Question

If the L.C.M of two numbers such that $L.C.M\left( {91,26} \right) = 182$, then find the H.C.F of (91, 26).

Answer 1

Hint – In this question use the concept that the product of two numbers is equal to the product of L.C.M and the H.C.F. The two numbers are 91 and 26. So simple substitution of values to this concept will get the H.C.F of required numbers.

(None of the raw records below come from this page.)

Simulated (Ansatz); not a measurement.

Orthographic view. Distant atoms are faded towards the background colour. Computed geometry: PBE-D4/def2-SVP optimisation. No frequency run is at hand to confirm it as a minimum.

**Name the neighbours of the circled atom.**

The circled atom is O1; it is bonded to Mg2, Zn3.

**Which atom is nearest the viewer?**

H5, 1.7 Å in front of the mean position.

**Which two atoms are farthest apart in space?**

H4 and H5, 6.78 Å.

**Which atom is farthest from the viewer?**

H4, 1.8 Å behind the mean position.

Complete step by step answer:
As we know that the H.C.F of the numbers is the product of common factors.
Least common multiple of two numbers is to first list the prime factors of each number. Then multiply each factor the greatest number of times it occurs in either number. If the same factor occurs more than once in both numbers, you multiply the factor the greatest number of times it occurs.
The L.C.M of 26 and 91 is 182
$ \Rightarrow L.C.M\left( {91,26} \right) = 182$ (Given).
And the product of two numbers is $\left( {26 \times 91} \right) = 2366$.
Now as we know that L.C.M $ \times $ H.C.F = product of two numbers.
Therefore, H.C.F = $\dfrac{{{\text{product of two numbers}}}}{{L.C.M}}$
$ \Rightarrow H.C.F\left( {91,26} \right) = \dfrac{{2366}}{{182}} = 13$
So the required H.C.F of 91 and 26 is 13.
So, this is the required answer.

Note – The least common multiple or the lowest common multiple of any two integers is the smallest positive integer that is divisible by both the numbers. The H.C.F or the greatest common factor of any two numbers is the largest factor which is common to both the numbers.